Insight
October 9, 2025

Libya’s Oil Smuggling, Fragmentation and Risk

Libya’s vast oil wealth sustains both the state and its divisions. Rival factions, militias, and foreign actors profit from smuggling and subsidies, making instability a permanent feature of Libya’s governance and economy.

Introduction

Libya occupies a pivotal position at the crossroads of Africa, the Maghreb, the Middle East, and the Mediterranean. It holds Africa’s largest proven oil reserves, approximately 48 billion barrels. Despite more than a decade of volatility, the Libyan oil industry and institutions such as the National Oil Corporation (NOC) and the Central Bank of Libya (CBL) have endured. Oil still provides over 90% of Libya's state revenue, paying for wages, subsidies, and imports that sustain the country’s society.

However, oil wealth provides both economic rewards and simultaneously creates risk. It keeps the economy afloat but is contested by rival governments and militias. The outcome of this is a nation that is not collapsed but fractured, where rival groups profit from instability.

Security Risks

For individuals or organisations, Libya presents an uncertain and often hostile environment. Oilfields and export terminals are contested by militias and foreign mercenaries, with blockades and clashes regularly halting operations. Security is frequently controlled by local groups whose loyalties shift, creating exposure to extortion, sudden contract breakdowns and reputational risks through association with smuggling networks. Among all African countries, Libya was ranked the 9th most fragile in 2024.

The Role of Oil

The oil sector remains the backbone of Libya’s economy. The NOC’s bureaucratic neutrality has allowed production to continue during the civil war. The CBL uses oil revenues to fund nearly 2 million public salaries and maintain broad subsidies.

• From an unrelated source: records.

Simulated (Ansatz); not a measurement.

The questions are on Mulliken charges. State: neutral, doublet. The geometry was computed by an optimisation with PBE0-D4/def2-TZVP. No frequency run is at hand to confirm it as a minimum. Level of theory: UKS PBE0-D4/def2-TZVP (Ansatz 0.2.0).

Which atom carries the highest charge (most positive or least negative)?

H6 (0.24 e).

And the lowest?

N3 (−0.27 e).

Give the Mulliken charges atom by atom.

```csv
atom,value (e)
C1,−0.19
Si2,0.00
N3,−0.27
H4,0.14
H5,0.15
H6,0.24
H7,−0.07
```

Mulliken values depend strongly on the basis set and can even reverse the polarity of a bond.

However, oil in Libya is not only an economic lifeline but also a commodity that fuels political rivalries and deepens instability. In Libya, the oil fields and export terminals are contested between the Government of National Unity (GNU) in Tripoli and Khalifa Haftar’s Libyan National Army (LNA), with both groups continually competing for control.  

The Sirte Basin, also known as the ‘oil crescent’, has been repeatedly blockaded, slashing output by hundreds of thousands of barrels per day. Losses since 2011 are estimated at over $160 billion.

Fuel Subsidies and Fragmentation

Libya’s subsidies make its fuel among the cheapest in the world. A litre bought cheaply domestically can sell for 20-30 times more in Tunisia, Malta, or Italy. Militias and criminal syndicates use this to their advantage and use the subsidised fuel from depots and refineries, moving it by land and sea.

Profits from subsidised fuel sales abroad drain the national treasury while reinforcing the power of militias that control Libya’s oil infrastructure.  A prominent example of this came in September 2017, when the NOC accused a militia of diverting fuel. The group retaliated by cutting power to western Libya, forcing the NOC to back down. Therefore, subsidies intended to help citizens can often end up funding armed groups.

Libya’s Smuggling Landscape

Other illicit trades overlap with fuel smuggling, creating alternative networks of power. The same groups often manage multiple trades. Smuggling revenues also diversify militia incomes, ensuring they have no incentive to relinquish local control. More examples include:  

• Human Smuggling: Libya remains the main departure point for migrants crossing to Europe. Coastal towns like Zawiya and Sabratha have militias earning millions from extortion.

• Arms Trafficking: Weapons from Gaddafi’s stockpiles have spread across the Sahel, continuing conflicts in countries like Mali.

• Drug Trafficking: Hashish and synthetic drugs transit through Libya’s ports and coasts toward Europe.

Dual Governments and Armed Groups

Libya does not function as a unitary state. Rival governments in Tripoli and Benghazi claim legitimacy, while real power lies with militias that act as both protectors and profiteers.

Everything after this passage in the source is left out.